Opinion
2017-00596
10-31-2018
Andrew Citron, New York, NY, for appellant. Berkman, Henoch, Peterson, Peddy & Fenchel, P.C., Garden City, NY (James E. Durso and Bruce J. Bergman of counsel), for respondent.
LEONARD B. AUSTIN SYLVIA O. HINDS-RADIX FRANCESCA E. CONNOLLY, JJ. (Index No. 1732/14)
Andrew Citron, New York, NY, for appellant.

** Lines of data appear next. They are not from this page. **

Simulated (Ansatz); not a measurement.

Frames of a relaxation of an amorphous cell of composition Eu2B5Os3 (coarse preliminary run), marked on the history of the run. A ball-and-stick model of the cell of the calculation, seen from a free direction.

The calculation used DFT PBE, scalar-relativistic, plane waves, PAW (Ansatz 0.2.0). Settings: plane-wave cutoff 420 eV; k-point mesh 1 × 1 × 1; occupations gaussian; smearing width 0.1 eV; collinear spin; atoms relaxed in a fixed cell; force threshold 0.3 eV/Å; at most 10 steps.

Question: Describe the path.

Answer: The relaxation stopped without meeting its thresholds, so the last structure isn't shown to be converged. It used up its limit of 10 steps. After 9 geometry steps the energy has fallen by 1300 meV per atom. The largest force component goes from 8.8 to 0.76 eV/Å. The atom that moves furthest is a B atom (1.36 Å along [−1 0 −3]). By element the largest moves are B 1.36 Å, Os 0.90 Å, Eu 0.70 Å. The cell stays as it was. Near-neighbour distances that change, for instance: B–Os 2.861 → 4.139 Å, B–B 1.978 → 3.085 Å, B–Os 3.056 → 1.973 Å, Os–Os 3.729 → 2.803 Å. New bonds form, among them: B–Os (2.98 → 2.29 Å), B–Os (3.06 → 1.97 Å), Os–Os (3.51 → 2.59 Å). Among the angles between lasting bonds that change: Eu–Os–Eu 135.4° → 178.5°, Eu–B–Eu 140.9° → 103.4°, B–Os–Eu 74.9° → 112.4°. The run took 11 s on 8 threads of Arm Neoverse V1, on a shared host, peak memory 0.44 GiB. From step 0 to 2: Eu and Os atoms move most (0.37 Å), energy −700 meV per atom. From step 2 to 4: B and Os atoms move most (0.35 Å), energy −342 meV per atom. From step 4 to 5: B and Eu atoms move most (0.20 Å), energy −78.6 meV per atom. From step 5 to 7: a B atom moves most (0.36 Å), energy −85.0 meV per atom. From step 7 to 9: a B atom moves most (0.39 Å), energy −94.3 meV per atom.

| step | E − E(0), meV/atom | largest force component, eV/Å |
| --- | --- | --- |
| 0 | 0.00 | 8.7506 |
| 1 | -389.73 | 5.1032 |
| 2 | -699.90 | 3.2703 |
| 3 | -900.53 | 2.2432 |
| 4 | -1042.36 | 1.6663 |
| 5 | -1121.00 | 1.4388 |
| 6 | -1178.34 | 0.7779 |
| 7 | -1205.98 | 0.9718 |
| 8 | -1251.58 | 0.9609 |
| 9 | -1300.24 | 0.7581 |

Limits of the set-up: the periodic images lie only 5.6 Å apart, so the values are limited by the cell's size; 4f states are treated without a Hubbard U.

Berkman, Henoch, Peterson, Peddy & Fenchel, P.C., Garden City, NY (James E. Durso and Bruce J. Bergman of counsel), for respondent.
DECISION & ORDER
In an action to foreclose a mortgage, the defendant 225 Ross Street Realty, Inc., appeals from a judgment of foreclosure and sale of the Supreme Court, Kings County (David B. Vaughan, J.), dated December 12, 2016. The judgment, upon an order of the same court (Lara J. Genovesi, J.) dated October 2, 2015, granting the plaintiff's motion, inter alia, for summary judgment on the complaint insofar as asserted against that defendant, to strike that defendant's answer, affirmative defenses, and counterclaims, and to appoint a referee to compute the amount due to the plaintiff, and upon an order of the same court (David B. Vaughan, J.) dated June 17, 2016, granting the plaintiff's motion to confirm a referee's report and for a judgment of foreclosure and sale and denying that defendant's cross motion to vacate the referee's report, among other things, directed the sale of the subject premises.
ORDERED that the judgment of foreclosure and sale is affirmed, with costs.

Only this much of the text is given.